The process to upgrade to this version uses a new Github branch strategy but will follow Terraform steps as usual - both updated in the AWS guide or Azure guideHowever, there are new variables and Terraform version updates required for this upgrade to work.  Please see the short list of changes required in the upgrade instructions here below 6.2.0. Upgrade directly to the latest patch of 6.2.x instead of 6.2.0 but follow the same instructions linked here.
The Cleanup process is now managed with a standard schedule with the name of "Cleanup" (name is case-sensitive).  This schedule name should never be changed. The schedule is defaulted to run every day at 12am UTC but users can adjust the day and time values as needed.
The Auto-Upgrade process is managed with a new standard schedule with the name of "Automatic Upgrade" (name is case-sensitive).  This schedule name should never be changed. This schedule is defaulted to run every Sunday at 12am UTC, but users can adjust the day and time values as needed to match the right upgrade window.
All meta monitor tables available in Databricks within the meta database will be changing names.  Any queries or notebooks referencing these tables should be updated to match the new table names. Please see the section Meta Monitor 2.0 and Cleanup for the new table names and locations.

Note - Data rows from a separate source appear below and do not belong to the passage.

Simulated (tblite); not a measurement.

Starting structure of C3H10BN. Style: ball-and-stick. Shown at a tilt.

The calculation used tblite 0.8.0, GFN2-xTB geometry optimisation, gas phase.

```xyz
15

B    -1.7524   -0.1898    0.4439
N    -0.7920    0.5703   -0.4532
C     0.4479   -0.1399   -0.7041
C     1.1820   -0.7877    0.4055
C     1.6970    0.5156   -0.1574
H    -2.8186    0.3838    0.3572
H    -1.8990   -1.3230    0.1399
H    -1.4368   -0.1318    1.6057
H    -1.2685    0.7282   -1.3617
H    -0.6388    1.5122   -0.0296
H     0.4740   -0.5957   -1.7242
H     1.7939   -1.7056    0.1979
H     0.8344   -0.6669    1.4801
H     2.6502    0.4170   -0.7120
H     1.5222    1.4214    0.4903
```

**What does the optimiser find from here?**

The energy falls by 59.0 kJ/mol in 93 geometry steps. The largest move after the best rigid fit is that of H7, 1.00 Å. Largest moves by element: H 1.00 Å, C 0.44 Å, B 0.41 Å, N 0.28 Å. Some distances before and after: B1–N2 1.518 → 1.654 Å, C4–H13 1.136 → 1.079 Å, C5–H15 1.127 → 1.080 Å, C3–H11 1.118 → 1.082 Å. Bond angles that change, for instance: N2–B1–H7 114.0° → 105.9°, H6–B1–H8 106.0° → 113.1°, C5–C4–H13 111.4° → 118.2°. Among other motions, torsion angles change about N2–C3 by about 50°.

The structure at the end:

Lowercase Conversion of Raw Attributes

As of the 6.0.0 release of DataForge, any new raw attributes ingested will be converted to lowercase column aliases.  Due to this change, yaml imports will not when promoting changes to sources with case sensitive changes from 6.1.x to 6.2.x.  This will continue to be the case moving forward for any sources created.  However, sources created before the 6.0.0 upgrade may now have a mix of casing in their raw attributes from ingesting with the "Force Case Sensitive" toggle turned off.

This version release will complete the conversion of all raw attribute column aliases to lowercase to enforce consistency.  If the exact same lowercase version of the column being converted already exists in a separate attribute column alias, then the new column alias after conversion will be appended with "_2".

Example of Attributes from Raw Schema Pre-6.2.0:

ID Version first created Column Name Column Normalized Data Type Column Alias
1 5.2.0 MyColumn Value string MyColumn
2 6.0.0 mycolumn value int mycolumn

 

Example of Attributes from Raw Schema Post-6.2.0:

ID Version first created Column Name Column Normalized Data Type Column Alias
1 5.2.0 MyColumn value string value
2 6.0.0 mycolumn value int value_2

Source UI Navigation and Filtering

There is a new and improved user interface for the Sources page which optimizes for performance.  Previously, if an environment had a few hundred sources or more, the Sources page would be slow to load and sometimes create a choppy user landing experience.  This UI has been refactored into a table with a "Load More" button at the bottom to load more sources to the view as needed.

mceclip2.png

Users can enjoy advanced filtering on the Sources page by using the filter drop-down "Add Filter" on the top left of the page, selecting a filter type, and then using the drop-down to the right to select the filter value.  Filter options have been added for Agent, Schedule, and Token.

mceclip3.png

Users now have the ability to categorize sources using Tokens and filter Sources by token on the Sources page to easily navigate!  The Token filter option will provide all of the key:value pairs available to filter on.  There is an optional search bar at the top of the filter value selection to narrow down the list.

mceclip0.png

(BETA) Auto-Upgrade

WARNING: This is a Beta feature and we do not recommend turning this setting on in any Production environments without first consulting support

We encourage anyone comfortable with trying this feature out to enable it in any Development or Sandbox environments.  Please share your feedback with the DataForge team on this new feature!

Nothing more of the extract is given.